This Week in New Haven (August 5 - 11)

This Week in New Haven (August 5 - 11)

Islands, ’80s nights, musicals and “excitals” come in pairs.

Monday, August 5
A 6 p.m. Cars & Vinyl Cruise Night at New England Brewing in Woodbridge cuts a just-show-up selection of local display cars with a popup vinyl record shop courtesy of Cromwell-based Uncle Joe’s Records.

Tuesday, August 6
“Connect with nature while finding inner peace” during a yoga excursion to Outer Island off the coast of Branford. The timing—from 8:45 a.m. to 12:30 p.m. on a Tuesday—is a stretch, though regular ferry stops through the afternoon provide flexibility on the back end.

Later, Broadway Island hosts the next Salsa Under the Stars. Led by the Yale Salsa Society, the gathering begins with a free beginner lesson from 6:30 to 7, followed by an open dance session.
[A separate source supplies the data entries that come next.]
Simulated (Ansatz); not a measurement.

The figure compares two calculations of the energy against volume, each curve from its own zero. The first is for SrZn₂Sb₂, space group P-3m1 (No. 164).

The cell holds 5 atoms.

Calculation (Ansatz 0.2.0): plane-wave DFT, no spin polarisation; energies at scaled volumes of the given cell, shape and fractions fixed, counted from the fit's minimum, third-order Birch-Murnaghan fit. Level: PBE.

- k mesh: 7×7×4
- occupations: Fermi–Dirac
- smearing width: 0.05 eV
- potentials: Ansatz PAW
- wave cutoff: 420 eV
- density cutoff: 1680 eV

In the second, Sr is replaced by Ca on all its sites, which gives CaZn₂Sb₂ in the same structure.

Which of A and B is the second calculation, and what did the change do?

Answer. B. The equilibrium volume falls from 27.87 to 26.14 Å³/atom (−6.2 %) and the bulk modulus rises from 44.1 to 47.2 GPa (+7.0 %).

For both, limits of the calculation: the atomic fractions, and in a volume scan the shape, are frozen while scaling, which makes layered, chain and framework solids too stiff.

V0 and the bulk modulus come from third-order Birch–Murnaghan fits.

At Best Video in Hamden, a 125th birthday retrospective celebrating the work of Alfred Hitchcock begins in the middle of his career with Shadow of a Doubt (1943). Co-written by Hamden’s own Thornton Wilder, the film, screening at 7, follows a young woman as she discovers that someone she knows is a serial killer—and as the killer discovers that she’s figured it out.

Thursday, August 8
An annual Community Greenspace Bus Tour organized by the Urban Resources Initiative leaves from City Hall at 5 p.m. “We will tour a few Greenspace sites on the west side of town via bus and stop at one of the sites for a light dinner.”

Magnolia Theatre Company presents a four-day, four-show run of Ride the Cyclone: The Musical starting at 7:30 in Hamden’s Whitneyville Cultural Commons. “In this hilarious and outlandish story, the lives of six teenagers from a Canadian chamber choir are cut short in a freak accident aboard a roller coaster. When they awake in limbo, a mechanical fortune teller invites each to tell a story to win a prize like no other—the chance to return to life. This popular musical is a funny, moving look at what makes a life well-lived!”

Friday, August 9
The next Happy Hour in the Plaza starts at 5 p.m. in Temple Plaza. Offering “music, food, drink[s] and game[s]” (of both the lawn and board varieties), the food and drink this time come from Geronimo, while the music comes courtesy of the New Haven Jazz Underground.

Brewery collective The Twelve Percent Beer Project hosts its annual Rare Fog Day, which presents an opportunity to taste what I assume are limited-supply variants of cohort member Abomination Brewing Company’s Fog series. The event actually spans two calendar days, with a session this evening from 6 to 9 and a day session tomorrow from noon to 3.

Starting at 7:30 tonight, “forty-two local young actors” in Milford-based Pantochino Productions’s “immersive summer program” bring a musical version of Charlie and the Chocolate Factory to New Haven’s own Educational Center for the Arts.

At 8, ’80s post-punk band The Chameleons, “one of the genre’s greatest bands,” perform their 1986 album Strange Times—which some fans of a different genre, dream pop, also consider seminal—at Hamden’s Space Ballroom.

Saturday, August 10
From 1 to 9 p.m., the Puerto Rican Festival of New Haven returns to the Green with food trucks, live music, DJs and vendors.

“Founded in 2021 by brothers and musicians Rod Harris Jr. and Ionne”—a.k.a. Maurice Harris—“to advance artist-driven works and inspire positive social change,” 5015 Records presents a 7 p.m “excital,” or “combination exhibition-recital,” at The Square at St. PJ’s (New Haven’s Episcopal Church of St. Paul and St. James). The night features performances by the Harris brothers—the former a Grammy-nominated jazz guitarist, the latter a “visionary electronica artist”—as well as “a curated selection of paintings and photography by New Haven-area creators, including works by Kulimushi Barongozi, Noé Jimenez, The Collective NHV, and Susan Warner-Lambert.”

Also at 7, improv comedy troupe The Regicides, an offshoot of A Broken Umbrella Theatre, headline a show at their home venue, The Smokestack. Opening things up are Dr. Caterwaul’s Cadre of Clairvoyant Claptraps, who “play[] music from around the world and use[] it as a launching pad for improvisations that never lose their sense of groove.”

Also at 7, a Back to the ’80s Party at Longley’s in Branford promises “all your favorite throwbacks” with “prizes for the best-dressed 80s outfits.”

Sunday, August 11
From 4 to 8 p.m., CANVAS, “a debut gallery showcase of art by Brenton Shumaker, creator of the brand Deadby5am,” appears at NXTHVN along with music, workshops, a panel discussion, a marketplace and refreshments.